The creative and cultural industries that Caribbean destinations are renowned for can be leveraged to not only bolster the regional economy but also to reduce the carbon footprint associated with long-distance imports.
There are also significant opportunities for Caribbean tourist entities to incorporate sustainable energy sources that are naturally available in the region such as solar power, wind, geothermal, or biomass into tourism infrastructure to reduce the sector’s reliance on fossil fuels, contributing to a more climate-resilient energy framework.
Many Caribbean tourist destinations have already been at the forefront of implementing solutions that actively support the preservation and health of ocean and marine ecosystems.
Through a multifaceted approach, some destinations have championed initiatives such as coral reef restoration projects and mangrove conservation efforts.
Partnerships with local communities, governmental bodies, and conservation organizations have led to the establishment of marine protected areas, fostering safe havens for marine life to thrive.
Collaborations with local communities and NGOs have led to beach clean-up campaigns and waste management programs, significantly reducing marine debris and pollution.
Furthermore, education and awareness initiatives integrated into tourism experiences have raised visitors’ consciousness about the importance of preserving these ecosystems, encouraging responsible behavior, and fostering a deeper appreciation for the oceans’ health and biodiversity.
Encouraging sustainable diving and snorkeling practices, promoting responsible tourism guidelines that safeguard delicate marine habitats, and advocating for reduced plastic usage have also been integral parts of their strategies.
In Jamaica, the government’s ban on single-use plastic bags, straws, and polystyrene has set a precedent for responsible environmental stewardship that has positively influenced conservationist attitudes in the tourism industry.
In closing, I want to reiterate that preserving the marine and ocean ecosystems and fortifying resilience against climate change is not just a choice for Caribbean destinations—it is a priority.
These actions safeguard not only the region’s natural assets but also the livelihoods and cultural heritage intertwined with these ecosystems. By taking proactive measures and fostering sustainability, Caribbean destinations can pave the way for a resilient future, inspiring global efforts toward environmental conservation.

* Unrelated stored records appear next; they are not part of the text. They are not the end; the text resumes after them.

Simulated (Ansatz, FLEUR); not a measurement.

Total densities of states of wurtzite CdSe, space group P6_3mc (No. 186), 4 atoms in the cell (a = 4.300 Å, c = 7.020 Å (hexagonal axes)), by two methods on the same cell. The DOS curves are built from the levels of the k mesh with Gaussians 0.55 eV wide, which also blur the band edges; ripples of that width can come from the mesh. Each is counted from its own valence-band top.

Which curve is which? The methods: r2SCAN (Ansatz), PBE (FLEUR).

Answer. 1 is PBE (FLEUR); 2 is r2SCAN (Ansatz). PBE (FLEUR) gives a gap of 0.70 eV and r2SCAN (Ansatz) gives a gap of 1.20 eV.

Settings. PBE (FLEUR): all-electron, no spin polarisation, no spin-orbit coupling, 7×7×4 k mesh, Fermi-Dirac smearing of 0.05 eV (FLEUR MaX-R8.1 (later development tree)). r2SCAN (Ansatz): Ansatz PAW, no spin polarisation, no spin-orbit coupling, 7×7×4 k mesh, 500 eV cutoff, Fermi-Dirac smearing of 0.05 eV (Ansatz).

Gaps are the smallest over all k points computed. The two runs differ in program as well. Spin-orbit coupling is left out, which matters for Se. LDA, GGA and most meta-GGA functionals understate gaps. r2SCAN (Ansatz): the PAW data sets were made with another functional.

The significance of these endeavors extends far beyond local borders, shaping a world where harmony between humans and nature is paramount for a sustainable tomorrow.
What is COP28?
The 2023 United Nations Climate Change Conference or Conference of the Parties of the UNFCCC, more commonly referred to as COP28, is the 28th United Nations Climate Change Conference, being held from 30 November until 12 December 2023 at Expo City, Dubai.